There is something so endearingly ladylike about a bold lip. It exudes power, femininity, identity, and fearlessness—a paint brush at the mercy of an unbounded color palette and one’s body as the canvas. Makeup fronts narratives without a written or spoken word, rather propelling a language of its own, and Maybelline New York has been telling these stories for over a century’s time.
Twas a night of rose-colored celebration at the Bar Marmont for a cocktail evening worthy of not one, but two occasions: the launch of the new Maybelline Serum Lipstick and the brand’s new global partnership with Miley Cyrus. Rooted in nostalgia and transformation, the campaign introduced a reinvention of their classic “Maybe it’s Maybelline” jingle—Miley’s version. Only an artist as inventive, all-immersive, and unabashedly authentic as she could be entrusted with such an iconic feat, and Miley holds dearly her relationship with makeup as another avenue of creative expression.

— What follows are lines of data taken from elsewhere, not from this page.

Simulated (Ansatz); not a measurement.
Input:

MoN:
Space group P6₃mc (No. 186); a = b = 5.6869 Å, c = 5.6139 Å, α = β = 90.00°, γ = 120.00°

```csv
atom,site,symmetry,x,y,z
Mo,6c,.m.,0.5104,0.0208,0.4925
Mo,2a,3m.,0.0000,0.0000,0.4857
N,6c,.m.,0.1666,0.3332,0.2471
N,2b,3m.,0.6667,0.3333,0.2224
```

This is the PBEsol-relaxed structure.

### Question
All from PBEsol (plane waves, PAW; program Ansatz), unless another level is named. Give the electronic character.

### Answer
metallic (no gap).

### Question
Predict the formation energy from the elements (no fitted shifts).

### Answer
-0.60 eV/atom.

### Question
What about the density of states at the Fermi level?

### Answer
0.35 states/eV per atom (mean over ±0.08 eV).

“I mean, I take lipstick and I use it in all different ways—whether it's patting it on my lips and then touching my cheeks and my eyes, I use my colors and blend them in different ways, and I use my mascara not like everyone else does. I just feel like you can have one product and use it in this kind of multitude of ways that ends up creating really fresh looks even if you only have a lipstick in your pocket,” Miley reveals. Such a product can be found in all 16 shades of the lippy of the hour, the Maybelline Serum Lipstick, which uses hyaluronic acid to increase hydration without compromising pigment or a barely-there feel to keep it as dynamic as possible.


Under Miley’s lyrical—often otherworldly—artistic presence, we are all students. She teaches us the meaning of beauty from the eyes of a woman who is ever-encapsulating and unapologetic—bending genres in her music and letting her present life and emotions lead her creativity, not boundaries.
“Everyone has a really unique perspective on confidence and authenticity,” she says. “I think someone can kind of grow into who they are and discover themselves. And I rediscover myself all the time—I feel like I was born with a certain sense of self and a certain sense of authentic essence, but I also feel that I've metamorphosized myself a lot too.”

Dressed in a full beat or bare-faced, this collaboration showcases the fluidity of beauty and how it has existed within us all along. Makeup is a vessel of self-endearment, a tool to express precisely what you’re looking to portray. Maybelline is showcasing a world in which music and makeup intertwine in a boundless coming-together of mediums for expression.
As Miley states: “I think I can use makeup to kind of translate a genre, whether that's doing something different with the eyes or the lips or the cheeks. You can really kind of use your face, in this way, as another microphone.”